Monday, May 9, 2011

Sunny With An 80% Chance of Hairdryer*

I wanted to share with you some entirely possible weather forecasts for the greater Austin area:

Scattered deck-chair lift-offs** with late afternoon starfish positions*** likely.

No clouds in sight with intermittent dust storms all day.

Swollen, cottony tongues accompanying dehydration goose-bumps, giving way to 100% chance of prayers for rain after noon.

Hazy with isolated patches of doom-and-gloom. 

Increasing chance of looking like you just took a shower with your clothes on before actually getting into the shower, throughout the day.

A Wheezing The Juice [see 00:25] Advisory has been issued for Travis County and surrounding areas, including the Hill Country, from 12:00 PM until 7:00 PM.  All convenience store employees should take cover immediately: head to an interior store-room with no exterior walls and do not come out until the All Clear has been sounded.

And reading between the lines of the real weather forecasts and interpreting these nuances is all part of the learning curve, which I accept.  Long runs start early; most groups begin at 5:30 AM, definitely no later than 6:00 AM.  I learned the intelligence of this schedule the hard...and slow...and extremely dehydrated way.  Never go on a ride of any length with less than three bottles.  Again a lesson learned through thirst and desperation for relief.

And I'm freaking loving it.  Even the wind.  Why, you ask?

Do you know how hot it would be withOUT IT?!?!

I did assault a convenience store 3 hours into yesterday's ride.  Everything I chose upon entering was gone before I got to the counter to pay - downed right there in the aisles; I refrained from wheezing the juice...technically...I used a cup! - so I had to go back for more.
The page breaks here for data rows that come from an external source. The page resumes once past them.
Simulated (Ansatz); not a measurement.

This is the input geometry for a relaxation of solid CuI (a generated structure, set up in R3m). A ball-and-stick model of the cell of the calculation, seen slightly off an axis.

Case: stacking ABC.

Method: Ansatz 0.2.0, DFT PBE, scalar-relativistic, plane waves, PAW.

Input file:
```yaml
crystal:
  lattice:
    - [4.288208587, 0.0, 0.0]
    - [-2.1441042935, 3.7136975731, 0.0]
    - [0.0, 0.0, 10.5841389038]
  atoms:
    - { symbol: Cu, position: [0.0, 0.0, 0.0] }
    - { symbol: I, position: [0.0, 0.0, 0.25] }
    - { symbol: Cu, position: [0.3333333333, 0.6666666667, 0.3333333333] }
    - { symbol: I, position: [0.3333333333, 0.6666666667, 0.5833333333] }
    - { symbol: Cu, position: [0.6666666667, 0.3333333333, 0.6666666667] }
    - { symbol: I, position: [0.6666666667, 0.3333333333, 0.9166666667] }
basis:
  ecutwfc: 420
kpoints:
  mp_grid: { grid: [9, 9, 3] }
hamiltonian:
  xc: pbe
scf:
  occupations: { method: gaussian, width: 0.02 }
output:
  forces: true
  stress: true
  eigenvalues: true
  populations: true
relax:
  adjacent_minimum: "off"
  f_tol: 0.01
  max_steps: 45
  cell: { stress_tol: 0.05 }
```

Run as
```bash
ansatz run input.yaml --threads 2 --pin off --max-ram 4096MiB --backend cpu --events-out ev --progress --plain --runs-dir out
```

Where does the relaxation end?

Because I had to get home and riding into a hairdryer is hairy business.


* Seriously warm dry heat with extremely windy conditions.  As in: I might as well have been riding the trainer with a hairdryer in my face.

** So windy deck-chairs are blowing away.

*** When, post-workout, an athlete can only sprawl face-up or -down in the middle of their living room, appendages sticking out to all sides.